I recently updated my Linkedin.com profile to have a title that doesn't make any sense and sounds more like I'm trying to pad my resume than actually describe what I do. . .
I do a lot at the office, even if sometimes I don't feel like doing anything at all. One of the not-made-up-but-looks-made-up titles I have is effectively "facilities manager." And being that I am facilities manager, I decided that our landscaping needs some serious help. Our building is located right between two busy restaurants (that serve alcohol) and across the street from a newly finished construction site. The parking lot that is sandwiched between our building and our neighboring restaurant is a breeding ground for trash. I don't think the weird wind patterns help. So yesterday, as I was managing my facility by picking up trash, pulling weeds, and sorting between our pretty (expensive) decorative rocks and random pieces of concrete, a guy walks by, stops in his tracks and says, "Shit girl, what are you doing? That's a man's job!" To which I replied that no, it wasn't a man's job and besides, at least it got me in the sun and away from my desk and he said, "Well, I guess it ain't exactly hard work," as if to imply that women can't do hard work.
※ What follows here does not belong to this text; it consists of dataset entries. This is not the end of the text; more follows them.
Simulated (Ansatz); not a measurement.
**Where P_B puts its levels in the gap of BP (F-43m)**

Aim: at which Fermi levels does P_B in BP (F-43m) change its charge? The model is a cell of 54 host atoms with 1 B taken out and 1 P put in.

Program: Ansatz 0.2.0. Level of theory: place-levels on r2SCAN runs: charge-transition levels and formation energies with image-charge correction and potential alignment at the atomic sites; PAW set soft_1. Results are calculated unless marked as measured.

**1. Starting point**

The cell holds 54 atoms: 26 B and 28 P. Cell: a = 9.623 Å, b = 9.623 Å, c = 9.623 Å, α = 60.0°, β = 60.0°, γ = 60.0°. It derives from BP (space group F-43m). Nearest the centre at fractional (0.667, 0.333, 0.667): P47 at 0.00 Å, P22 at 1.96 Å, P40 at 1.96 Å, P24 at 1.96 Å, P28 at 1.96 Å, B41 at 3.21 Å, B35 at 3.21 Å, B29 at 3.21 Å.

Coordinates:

He wished me well and said that as long as I was getting paid for it, and I was happy, that was the important thing.
Well said, sir.
I continued my way around the building. The other side of our building serves as a smoking post for one of the restaurants and their were cigarette butts EVERYWHERE. There were a lot on the other side, but nothing like this.
Side note: When I was younger and my dad had reroofed our house, he paid each of us kids a penny a nail. We spent a whole summer scouring the yard for nails, just so we could earn enough pennies to go to the Drive-Thur and buy candy cigarettes. (Ah, the irony.)
This, of course, is where I got the idea. I want to write the owner of the restaurant and encourage him to have his employees use the smoking booth that is provided about 50 feet away from our office, and if not, I would charge a quarter per butt that I have to pick up. I'm certain that I could make a fortune. I also wondered how ethical it would be to just pay a homeless person like. . . $20 to pick up as many as possible in one hour. How hard would they work for an hour?
Which brings me to my last story.
A few months ago the boys and I stopped at my office to see the progress of the first floor remodel before going to City Creek. A guy knocked on the window and was sobbing - SOBBING - about how he was stranded and just needed $16 in order to buy a plane ticket to get back to Texas and could we please help? I think the boys were less affected by the story, and more anxious to get the flamboyant, crying man away from the window. We gave him money. Only, not but an hour later, we found him hitting others up at City Creek for money. James confronted the guy, and saved one family from listening, but he can't be around all the time now can he? On Wednesday, Andre and I were sitting in the car of my office lot, and there was our little gay friend, as bold as ever, hitting people up for money. Then yesterday, as I sat picking up broken glass from amongst our rocks (a task only a little less worse than picking up cigarette butts), there he was again! He knocked on one person's window and was not crying this time. But then he passed by me a few other times, mumbling the F-word under his breath. I asked him if he wasn't meant to be in Texas months ago, and he just waved his arms at me and kept walking.